A growing portion of B2B commerce goes through marketplaces, large and small. This forces suppliers and buyers adapt the way they interact and trade together. Prospecting, payments and credit management will never be the same again. And Trade Finance is reinventing itself for the marketplace era.
Beyond marketplaces, platformization is radically transforming the enterprise service stack: CRM is now a platform, so is accounting, so is invoicing… And so becomes banking. Platformization concentrates data into platforms, which can then be accessed and interpreted for new use cases – in particular for Trade Finance. Step by step, this will lead to a mapping of the B2B Graph, as we call it at EHDA.
The race to provide powerful Trade Finance solutions to SMEs is largely underway and this results in a lot of product and marketing creativity, which is very inspiring for the entire industry. EHDA also sees it as the emergence of a new generation of sophisticated yet accessible solutions, that are more inclusive and will make the life of SMEs a lot easier.
The boundaries between century-old products (letter of credit, factoring, TCI, surety) are about to explode due to new technologies which allow new value propositions to be designed and processes to be reinvented from scratch. This is not necessarily the sign of an uberization of Trade Finance, but possibly the beginning of an era where it will be more diverse and efficient.
With the platformization of accounting in particular, ledger / invoice data is accessible in unprecedented ways. In web-like ecosystems, several players start pooling this proliferation of data, step by step mapping the B2B Graph, as we call it at EHDA.
Traditional models in Trade Finance are undergoing a fundamental reboot thanks to the augmented intelligence of human experts leveraging machine learning capabilities.  We see this as one of the best illustration of the opportunity to partner between legacy players and Fintech / Insurtech innovators.

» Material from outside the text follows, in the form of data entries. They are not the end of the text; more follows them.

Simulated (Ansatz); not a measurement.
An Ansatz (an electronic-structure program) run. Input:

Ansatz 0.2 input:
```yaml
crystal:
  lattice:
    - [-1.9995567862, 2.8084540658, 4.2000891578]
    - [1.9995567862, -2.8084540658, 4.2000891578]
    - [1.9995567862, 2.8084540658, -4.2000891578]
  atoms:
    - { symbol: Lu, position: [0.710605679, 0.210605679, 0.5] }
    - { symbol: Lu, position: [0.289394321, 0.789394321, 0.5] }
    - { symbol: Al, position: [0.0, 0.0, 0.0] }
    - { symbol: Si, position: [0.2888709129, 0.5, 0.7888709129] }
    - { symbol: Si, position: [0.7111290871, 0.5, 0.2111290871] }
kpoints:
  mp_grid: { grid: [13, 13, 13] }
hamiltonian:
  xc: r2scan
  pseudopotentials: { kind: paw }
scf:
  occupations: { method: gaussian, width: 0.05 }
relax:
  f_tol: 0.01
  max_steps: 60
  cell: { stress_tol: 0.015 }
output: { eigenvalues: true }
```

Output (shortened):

Banks and insurers participate in several initiatives to benchmark their respective predictions, for example regarding Prediction of Defaults. Trade Finance players can also leverage a similar coopetitive approach to improve the financing of supply chains.
Blockchain was all over the news after various letter of credit experimentations, but it may not be the most interesting application of this technology to Trade Finance. Sharing confidential data such as receivables or default predictions is sensitive, all the more when it involves complex regulated players –  a problem where blockchain is particularly promising.